Reading Terry Pinkard’s “Practice, Power, and Forms of Life: Sartre’s Appropriation of Hegel and Marx” (2022), part 2.

What follows is less than a book review and more than a book report – I hope. My plan is to convey a first impression, chapter-by-chapter, every week or so.


Spontaneity’s Limits: Tragic Counter-Finality.

Spontaneity is a form of agency that’s dependent on the presence of others. In its basic form, this doesn’t necessarily imply acting with others, or collective action; it takes the form of acting on new reasons whether individually or collectively. I take it that what counts as a reason for action is to be broadly construed. It isn’t only a matter of inferences from principles, for example; a reason to act could take the form of an imaginative redescription of the possibilities latent in a situation. Whatever its form, a reason specifies a purpose: action is intelligible only teleologically, for only a purpose can draw together a sequence of acts such that they are understood as one action. This is the “finality” of action. Spontaneity, then, characterizes acts by which agents commit themselves to purposes other than those to which they were previously committed, at either the individual or the collective level.

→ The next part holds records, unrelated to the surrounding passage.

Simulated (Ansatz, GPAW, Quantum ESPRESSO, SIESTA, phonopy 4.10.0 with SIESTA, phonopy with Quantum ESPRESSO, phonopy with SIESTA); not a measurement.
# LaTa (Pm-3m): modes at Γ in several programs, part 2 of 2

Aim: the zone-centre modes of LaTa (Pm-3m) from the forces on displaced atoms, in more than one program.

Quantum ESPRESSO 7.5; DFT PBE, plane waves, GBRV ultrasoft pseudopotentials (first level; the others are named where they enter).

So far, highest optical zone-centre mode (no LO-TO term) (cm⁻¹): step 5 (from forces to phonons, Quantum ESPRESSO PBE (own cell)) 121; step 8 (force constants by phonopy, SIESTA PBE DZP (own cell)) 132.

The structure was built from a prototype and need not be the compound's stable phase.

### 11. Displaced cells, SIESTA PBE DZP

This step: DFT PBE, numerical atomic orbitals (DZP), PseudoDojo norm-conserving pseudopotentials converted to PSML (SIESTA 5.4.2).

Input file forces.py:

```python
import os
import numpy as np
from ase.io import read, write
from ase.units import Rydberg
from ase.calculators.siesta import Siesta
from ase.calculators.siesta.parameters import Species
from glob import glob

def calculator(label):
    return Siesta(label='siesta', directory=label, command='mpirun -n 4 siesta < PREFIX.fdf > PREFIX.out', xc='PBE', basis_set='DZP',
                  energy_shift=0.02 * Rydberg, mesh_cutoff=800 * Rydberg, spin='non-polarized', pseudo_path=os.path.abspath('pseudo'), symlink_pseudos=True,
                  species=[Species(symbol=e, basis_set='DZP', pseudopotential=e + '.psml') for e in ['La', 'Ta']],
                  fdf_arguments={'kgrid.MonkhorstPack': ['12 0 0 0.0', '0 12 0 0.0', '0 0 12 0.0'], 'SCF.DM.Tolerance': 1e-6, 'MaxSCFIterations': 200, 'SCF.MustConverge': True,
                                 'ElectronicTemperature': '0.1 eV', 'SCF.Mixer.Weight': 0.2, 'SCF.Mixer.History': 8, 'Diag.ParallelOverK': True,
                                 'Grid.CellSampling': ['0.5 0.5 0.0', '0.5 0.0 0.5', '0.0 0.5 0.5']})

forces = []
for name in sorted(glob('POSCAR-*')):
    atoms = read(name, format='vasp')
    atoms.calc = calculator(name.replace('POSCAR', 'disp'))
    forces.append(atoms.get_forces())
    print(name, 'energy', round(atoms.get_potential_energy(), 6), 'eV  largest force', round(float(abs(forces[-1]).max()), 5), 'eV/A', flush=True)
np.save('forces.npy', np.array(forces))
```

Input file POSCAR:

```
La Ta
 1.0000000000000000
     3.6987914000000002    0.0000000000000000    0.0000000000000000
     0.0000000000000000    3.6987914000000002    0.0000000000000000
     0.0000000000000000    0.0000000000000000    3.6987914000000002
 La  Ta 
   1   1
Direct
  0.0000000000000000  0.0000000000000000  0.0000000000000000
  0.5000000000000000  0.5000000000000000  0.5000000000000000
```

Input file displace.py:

The problem with individual spontaneity is that it can be rendered “inert” – meaning, I take it, that it can fail to manifest itself, either by being “frozen into routinized or institutionalized forms” or by “outright oppression or by means of a dominating ideology” (30). Under these circumstances, collective action – “a spontaneity that is possible only in the spontaneity of others, in which each serves as the mediating third party to any other two” (30) – is required to alter the institutional conditions responsible for the inertia. The new purpose is now attributed to what Pinkard, following Wittgenstein at this point rather than Sartre, calls a “form of life,” i.e. “a way of being together” or, in Sartre’s own terms, a “praxis.”

In chapter 2 we encounter “Spontaneity’s Limits.” The first such limit is “tragic counter-finality.” If action is only intelligible teleologically, in terms of its final end, then understanding the failure to achieve its end or its achievement of a different or opposing end is essential to making sense of action. Counter-finality can be “tragic” in that “some type of process or activity in which something originally in play turns out to transform itself into something other or perhaps to generate something other than itself that undermines it” (31). Pinkard stresses that counter-finality should not be confused with the idea of unintended consequences, which are unforeseen causal results of actions. Ends, however, belong to the space of reasons, not causes; they are attributes of the meaning of actions. It is this semantic dimension of action that makes it possible for an individual or group to be “at odds with itself,” and this is, in Sartre’s terms, the “dialectical” aspect of action.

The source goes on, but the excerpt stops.